Former DEM Directors Call for Repairs to R.I. Parks, Beaches

By TIM FAULKNER/ecoRI News staff

Bob Bendick, who served as DEM director from 1982-90, took this photo of erosion recently at Beavertail State Park in Jamestown, R.I. ‘This is the kind of problem that when not able to be addressed now becomes much more difficult and costly in the future,” he said.

Bob Bendick, who served as DEM director from 1982-90, took this photo of erosion recently at Beavertail State Park in Jamestown, R.I. ‘This is the kind of problem that when not able to be addressed now becomes much more difficult and costly in the future,” he said.

Ten former directors of the Rhode Island Department of Environmental Management (DEM) are urging the General Assembly to restore funding to a depleted agency so it can address much-needed repairs at state parks and beaches.

In a May 20 letter to state senators, the previous agency heads wrote that “management of Rhode Island’s public lands is now so gravely underfunded that the quality of our parks and the park experience for visitors and residents are noticeably declining despite the best efforts of the DEM staff.”

They refer to a 2018 analysis of the Ocean State’s park and recreation facilities that found full-time park staff dropped from 123 in 1989 to 42. The reduced staff is maintaining twice the acreage per staff member than the national standard. Meanwhile, there is a backlog of $50 million in beach and park maintenance work.

Reduced staff has lead to an over-reliance on seasonal employees and contractors who respond to immediate needs while longer-term planning and maintenance, typically performed by full-time planners and administrators, suffers.
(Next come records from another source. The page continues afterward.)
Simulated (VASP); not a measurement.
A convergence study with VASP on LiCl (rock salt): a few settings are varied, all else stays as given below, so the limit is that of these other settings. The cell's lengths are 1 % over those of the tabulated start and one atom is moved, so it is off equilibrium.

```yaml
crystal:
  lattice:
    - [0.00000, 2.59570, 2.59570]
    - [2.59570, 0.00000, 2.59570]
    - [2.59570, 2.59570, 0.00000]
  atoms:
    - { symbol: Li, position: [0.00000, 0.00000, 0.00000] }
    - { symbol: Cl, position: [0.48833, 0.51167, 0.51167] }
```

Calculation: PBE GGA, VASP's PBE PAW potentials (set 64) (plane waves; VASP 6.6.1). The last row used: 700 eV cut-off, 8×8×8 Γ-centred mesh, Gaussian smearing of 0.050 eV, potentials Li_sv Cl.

“The Rhode Island state park system is at a critical crossroad,” according to last year’s report. “Without a concerted effort to increase staffing and funding, the system will continue to deteriorate, and the department will be unable to keep some facilities open and adequately staff and maintain others.”

Climate change is also putting more demand on Rhode Island’s park system. Warmer weather brings more people to the outdoors and extends the beach and recreation season. Structures need to be built and maintained to deal with climate-change impacts such as sea-level rise and increased rainfall.

The 2018 organizational and operations study, done by two independent consultants, offers a plan for fixing the state’s 24 parks, beaches, bikeways, and recreational facilities. The 10 former DEM directors endorse the report’s recommendations of hiring eight new park staff this year and 16 over four years. The new employees would include six skilled labor positions to address plumbing, electrical work, and arborist services.

The former directors also want to restore the practice of having beach and campground fees pay for those operations, rather than have the money added to DEM’s overall budget.

“Studies have shown that park users are more willing to pay fees if they know they are being reinvested in park facilities,” according to their recent letter.

Overall, DEM’s staff has shrunk from 650 employees more than a decade ago to 381 today. The state’s beaches and parks remain as popular as ever, with 9.4 million visits annually. In fact, beach visits are up 37 percent since 2010.

The former DEM heads refer to economic benefits of state recreation areas highlighted in the 2018 study, such as $38.8 million in annual tax revenue, $312 million in consumer spending, and 3,709 jobs supported each year.

Current DEM director Janey Coit thanked the group for their plea. But, so far, no one in the General Assembly has responded to the letter. The House and Senate are expected to pass a new budget in the coming weeks.

At a May 1 budget hearing, Coit made a plea for 11 additional employees and $4 million for the 2020 fiscal budget. Eight of the employees are needed for maintenance and other services at state parks and beaches, she said.

The May 20 letter is signed by Mike Annarummo, Bob Bendick, Louise Durfee, Tim Keeney, Andy McLeod, Jan Reitsma, Michael Sullivan, Fred Vincent, George Welly, and Edward Wood.

Here are some facts about Rhode Island’s public recreation areas:

The Division of Parks and Recreation manages more than 8,200 acres of parks, beaches, campgrounds, bike paths, historic sites, picnic areas, trails, athletic fields, dams, fishing access, and boat ramps. They include 1,000 campsites and 400 miles of trails for biking, hiking, and walking.

In 2016, the park system generated $6.8 million in revenue. Beach parking accounted for 45 percent; camping 27 percent; concessions and leases 23 percent; golf 3 percent, and parks 2 percent.

The $10.6 million in expenses in 2016 was spent on general operating (37 percent); full-time salaries (27 percent), and seasonal staffing (29 percent).